Cape Town Congregational ChurchThe Cape Town Congregational Church started as a Church for the members of the 93rd Regiment of the Sutherland Highlanders.

With the arrival of James Read in 1800 a Calvinistic Society was formed with members pledging to help each other in Christian Life. With the arrival then of Rev. George Thom in 1813 members of the Fellowship on 6 May 1813 gave each other the hand of Christian fellowship, which constituted themselves into a church and the Rev Thom, conducted the first Free Church service ever held on South African soil. Out of 90 communicants, 63 were members of the 93rd Regiment of the Sutherland Highlanders. The following year this regiment was transferred to India leaving the membership of the church with 27 members.

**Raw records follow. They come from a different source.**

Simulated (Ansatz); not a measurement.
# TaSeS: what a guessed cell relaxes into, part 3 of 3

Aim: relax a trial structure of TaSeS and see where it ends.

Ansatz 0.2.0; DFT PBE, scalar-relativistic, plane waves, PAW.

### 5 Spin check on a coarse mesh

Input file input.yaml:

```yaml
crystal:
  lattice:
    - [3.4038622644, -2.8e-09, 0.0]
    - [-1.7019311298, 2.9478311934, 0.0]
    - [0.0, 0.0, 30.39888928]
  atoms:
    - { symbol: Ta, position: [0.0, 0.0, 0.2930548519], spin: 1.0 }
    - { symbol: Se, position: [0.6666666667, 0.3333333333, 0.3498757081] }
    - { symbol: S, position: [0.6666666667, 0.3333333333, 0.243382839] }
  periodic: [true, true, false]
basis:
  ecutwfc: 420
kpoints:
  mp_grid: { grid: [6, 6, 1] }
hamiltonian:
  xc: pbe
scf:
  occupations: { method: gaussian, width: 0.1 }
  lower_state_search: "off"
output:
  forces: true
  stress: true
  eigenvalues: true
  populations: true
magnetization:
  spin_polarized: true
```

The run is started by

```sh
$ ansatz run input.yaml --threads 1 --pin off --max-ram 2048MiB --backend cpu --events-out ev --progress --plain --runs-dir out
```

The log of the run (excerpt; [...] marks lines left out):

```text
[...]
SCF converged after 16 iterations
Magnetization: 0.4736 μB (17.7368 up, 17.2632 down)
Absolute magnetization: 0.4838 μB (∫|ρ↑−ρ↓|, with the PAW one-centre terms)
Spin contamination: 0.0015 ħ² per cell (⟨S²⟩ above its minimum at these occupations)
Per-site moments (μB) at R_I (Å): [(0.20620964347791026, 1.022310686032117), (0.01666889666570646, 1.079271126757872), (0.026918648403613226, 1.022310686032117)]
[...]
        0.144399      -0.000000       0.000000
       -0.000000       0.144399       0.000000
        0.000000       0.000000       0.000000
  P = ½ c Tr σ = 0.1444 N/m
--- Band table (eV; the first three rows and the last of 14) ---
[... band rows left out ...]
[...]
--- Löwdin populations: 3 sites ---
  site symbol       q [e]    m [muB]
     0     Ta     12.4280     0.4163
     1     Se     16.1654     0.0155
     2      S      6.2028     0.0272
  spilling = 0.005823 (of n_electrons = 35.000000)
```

On 3 April 1820 Dr. John Philip arrived in the Cape and was formally invited to the Pastorate of this Church. He accepted the offer however with the stipulation that the church should be governed by a Church Meeting – the start of the First Definite Congregational Church in South Africa came into being. They met in the Orphan Chambers in Parliament Street and moved later to a building in Church Square which later became the Cape Town Club, and was known as the Union Chapel. Later a Church was built in Caledon Square which became the headquarters of the Congregational Church in Cape Town.

This church however had a small membership. The group that met in Church Square had to vacate the premises and the Rev Pitt started the Trinity Congregational Church, quite independently from the one in Caledon Square, in the St. Martini’s School room in Queen Victoria Street. The use of this building was kindly granted at a nominal rental by the German Evangelical Lutheran Church in Long Street.

The first service to be held in this room by the Rev Pitt was on Sunday 11 April 1896 and three adults and 5 children were present. It was decided to buy as site for a church in the area known as Tamboerskloof. Part of the Saasveld Historical Gardens was obtained and the new Trinity Church, Kloof Street was opened on the 13 February 1898.

A Management board was also formed. On 30 January 1907 the Trinity Church, Kloof Street and the Congregational Church Caledon Square united and the Union Church in Kloof Street were formed. Early in 1916 , Rev Pitt and his Church Council started looking for a larger site for the Church. In 1919 Rev Pitt’s health became poorly and a young man was appointed to assist his as the members did not want him to retire. He died in July 1919 and was succeeded by the Rev. Penalligon. In 1920 the present site was bought and a church built was officially opened by Princess Alice Countess of Athlone in April 1925. In 1917 Rev Bowen also became the minister but died in 1928.

The Stephenson Hall was added in 1935, in 1964 Louis Bosman Hall and in 1968 the Chapel.

Many ministers of the church occupy a notable place in South African History, including Dr. John Philip, Rev James Cameron, Rev T.D. Philip and the Rev John Mullineux.

But perhaps one of the most prolific people was the famed explorer Dr. Livingstone would preach at the desk which is now the communion table inside our church. Talking of Dr Livingstone, many years ago I was doing some research at the church and lady secretary told me that the desk inside the church apparently had Livingstone’s signature on it, but from all the polishing over the years this magnificent piece of furniture had sadly had his name rubbed off. I ask the lady if I could have a look at the desk as I might be able to find the signature – she was baffled but said “yes go ahead”. A silversmith taught me this trick many years ago and said if you breath lightly on silver or wood you will see any indents or engraving appear. After a few minutes of huffing and puffing along the edges of the desk, low and behold, the Livingstone’s signature appeared. I am not sure who was more shocked, her or me.

One of the other prominent members of the church was actually invited to serve as Prime Minister; the man was Saul Solomon founder of the Cape Argus.

The organ was bought from St. Mary’s in Woodstock, and completely renovated after the last war in memory of Messrs Ernest Hammond, Jack Van Niekerk, Duncan Bowen, Neville Bellamy and Jack Mills who paid the supreme sacrifice during the 2nd World War.

If you look near the entrance to the Graafs Trust Building, you will see a circular blue plaque reading “Site of Union Chapel. First Congregational Church in South Africa 1921”

The following churches were also then established: Claremont Congregational Church 1840, Sea Point 1893, Observatory 1894 and Rondebosch 1903.

The church records for the Trinity Church which go back to 1821 are now housed in the Kloof Street Church. The Sea Point Church records are also available at the church as well.